Canadian teacher Maggie MacDonnell receives the Global Teacher Prize from Sheikh Mohammed bin Rashid al-Maktoum, Vice President and Prime Minister of the United Arab Emirates and ruler of Dubai, during a ceremony in Dubai in March 2017. MacDonnell, who works in a fly-in only village in the Arctic, was among 10 finalists chosen from 179 countries and won a $1 million prize.
Palestinian teacher Hanan al-Hroub won the $1 million Global Teacher Prize in 2016 for her innovative approach in using play to counter violent behavior. Hroub grew up in a Palestinian refugee camp in Bethlehem and now teaches at a high school in the West Bank.
Finalist Mike Wamaya is a former professional dancer. Now, through Annos Africa, a charity in Kenya that teaches art and dance classes to orphans and disadvantaged children, he provides arts education in the slums of Nairobi.
Finalist Raymond Chambers, a teacher at Brooke Weston Academy in the UK, developed new software for learning, using Microsoft Kinect. He has made ICT lessons more fun and engaging for his pupils.
Chinese finalist Boya Yang is a psychologist and teacher, helping vulnerable students by offering psychological information and guidance to parents and adolescents. In the past three years Boya has set up a center in her school to get teenage girls professional advice and support, reaching and helping over 50,000 teenagers, teachers, and parents.
Finalist Wemerson da Silva Nogueira, a teacher in a crime-ridden area of Boa Esperança, Brazil, created a dynamic curriculum to science classes and has been attributed for rescuing 90% of his students from the world of drugs and crime.
Finalist Salima Begum from Pakistan has helped create awareness amongst parents regarding girls' education and its benefits, and she has pioneered mentoring in the community. She has also helped instruct over 7,000 teachers across her province, and 8,000 more throughout Pakistan through the education reform program.

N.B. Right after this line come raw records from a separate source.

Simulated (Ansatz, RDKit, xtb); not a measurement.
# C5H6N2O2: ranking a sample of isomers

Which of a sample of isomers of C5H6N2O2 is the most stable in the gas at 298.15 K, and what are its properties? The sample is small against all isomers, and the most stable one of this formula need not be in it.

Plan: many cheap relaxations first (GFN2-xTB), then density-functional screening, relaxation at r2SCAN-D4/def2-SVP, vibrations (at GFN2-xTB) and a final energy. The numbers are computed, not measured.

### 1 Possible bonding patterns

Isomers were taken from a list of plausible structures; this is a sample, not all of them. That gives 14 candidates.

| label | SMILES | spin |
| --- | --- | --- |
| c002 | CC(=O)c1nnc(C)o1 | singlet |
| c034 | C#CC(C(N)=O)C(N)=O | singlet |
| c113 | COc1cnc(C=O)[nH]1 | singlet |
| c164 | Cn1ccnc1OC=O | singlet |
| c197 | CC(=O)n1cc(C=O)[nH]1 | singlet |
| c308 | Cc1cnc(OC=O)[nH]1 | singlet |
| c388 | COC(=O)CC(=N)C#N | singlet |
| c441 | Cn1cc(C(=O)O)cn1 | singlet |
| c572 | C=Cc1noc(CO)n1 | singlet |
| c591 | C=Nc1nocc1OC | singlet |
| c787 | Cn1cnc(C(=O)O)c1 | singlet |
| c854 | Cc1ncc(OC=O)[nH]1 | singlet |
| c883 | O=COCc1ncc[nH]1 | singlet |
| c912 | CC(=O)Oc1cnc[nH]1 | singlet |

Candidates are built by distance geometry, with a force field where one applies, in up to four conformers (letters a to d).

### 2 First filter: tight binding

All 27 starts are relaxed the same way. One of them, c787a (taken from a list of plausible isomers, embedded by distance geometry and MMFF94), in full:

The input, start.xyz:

German finalist Marie-Christine Ghanbari Jahromi aims to increase the self-esteem and empathy of her students, using action methods, such as her Sportpatenproject, encouraging children with a sports mentor and physical activities. The collaborative nature of her sports project has also helped refugee children in Germany integrate more readily into German society.
Finalist Ken Silburn was inspired to become a science teacher by the example of the fine teachers who taught him in his youth. Many of Ken's students have received scholarships to study science at university, and he has been awarded the Prime Minister's Prize for Secondary Science Teaching.
Jamaican finalist Tracy-Ann Hall found school difficult herself, due to undiagnosed dyslexia. She first trained as an automotive technician and worked in a garage. This experience in training other learner mechanics gave her a lifelong love of teaching, and after further schooling she ended up teaching a group of students who had previously been written off as "poor" and turned them into a great success.
David Calle, a Spanish finalist, was concerned about the lack of support for students outside the classroom, so 10 years ago he uploaded a maths video to YouTube. After this caught on, he began uploading maths, physics, and chemistry videos for families who couldn't afford a private tutor to bolster what is available in the traditional classroom. Now his Unicoos videos have been viewed by over 30 million students.